900 new recruitment businesses set up shop so far this year lower than in 2016, but it’s too early to suggest a possible slowdown in 2017
The number of new recruitment agencies that opened their doors in the first four months of 2017 reached almost 900. But although the rate of growth marks a slowdown compared to 2016, this number is expected to rise after the General Election, according to a leading PR firm for the recruitment industry, ClearlyPR.
Figures obtained by ClearlyPR this week, under a Freedom of Information request from Companies House, show that between January 1st and April 30th this year a total of 887 new recruitment businesses were officially registered.
In January, 302 new agencies were registered while 181 and 298 were registered in February and March respectively. In April, the figure was 106 as news of the snap General Election appears to have slowed down the number of recruiters opting to go it alone.
On average, 221 new agencies were registered in each of first four months of 2017 compared to an average of 380 that registered each month during the whole of 2016.

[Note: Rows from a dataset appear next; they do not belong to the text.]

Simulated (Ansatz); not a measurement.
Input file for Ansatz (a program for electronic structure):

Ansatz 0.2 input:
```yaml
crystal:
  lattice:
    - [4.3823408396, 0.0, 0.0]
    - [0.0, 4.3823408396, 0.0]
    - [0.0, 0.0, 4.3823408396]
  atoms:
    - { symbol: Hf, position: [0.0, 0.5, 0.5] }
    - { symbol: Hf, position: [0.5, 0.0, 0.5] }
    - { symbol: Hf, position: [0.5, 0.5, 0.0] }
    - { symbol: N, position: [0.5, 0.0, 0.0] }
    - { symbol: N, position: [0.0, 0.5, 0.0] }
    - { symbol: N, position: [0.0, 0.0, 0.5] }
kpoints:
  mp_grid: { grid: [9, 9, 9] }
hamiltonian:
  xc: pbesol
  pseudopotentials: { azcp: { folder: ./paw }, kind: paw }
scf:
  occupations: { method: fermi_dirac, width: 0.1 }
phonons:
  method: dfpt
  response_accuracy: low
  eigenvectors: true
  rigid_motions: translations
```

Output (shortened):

This brings the total number of recruitment agencies in the UK to a record-high of 27,788 – a three-fold increase since January 2012, and a rise of 18,158 in just five years.
In 2016, 4,529 new recruitment businesses were registered compared to 3,984 in 2015 and 3,027 in 2014.
Commenting on these latest findings, Paul MacKenzie-Cummins, Managing Director of ClearlyPR said: “The last three years have seen exceptional growth for the recruitment sector.
“Positive trading conditions combined with improved employer confidence have provided the perfect platform for aspiring recruitment entrepreneurs to go it alone.
“But while the number of new agencies registered since the start of the year is lower than the average that started up last year, we predict an upswing in the coming months.”
“During the first half of 2016, the number of newly registered recruitment businesses was actually lower than the number we have seen so far this year. Much of this was down to many would-be recruitment entrepreneurs delaying their plans pending the outcome of the Brexit vote in June.
“It is a similar story this year too. Last month’s announcement that there will be a snap General Election in June would appear to have had the same effect, as the low numbers of those setting up shop in April would testify.
“However, if last year is any indicator, we can expect to see this rise once more after the outcome of the election has been decided.”
Indeed, the two months immediately after the UK voted to leave the EU saw a sharp rise of 1,051 recruitment agencies registering as new businesses – representing almost 1 in 4 (23%) of all new registrants throughout the whole of 2016.
“The recruitment industry continues to a major driver for the UK economy, and there are few sectors – if any – that can match it in terms of entrepreneurship.
“But with this increased competition comes the need for agencies to find new ways to raise their profile and position themselves as a go-to provider in their sectors. If they don’t, their competitors will catch up and eventually overtake them.
“Being a ‘name’ no longer suffices. We are in an age of influencer marketing, where client decisions are increasingly being based on their own experiences and those of others who have engaged with that agency brand.
“In practice, that means having an appealing brand that is communicated through a strong social media presence, enhanced client and candidate engagement (not just selling), and having an active presence in the media where their target audience ‘hangs out.’”
Note: The figures quoted were obtained from Companies House under a Freedom of Information request and are correct as at 8th May 2017.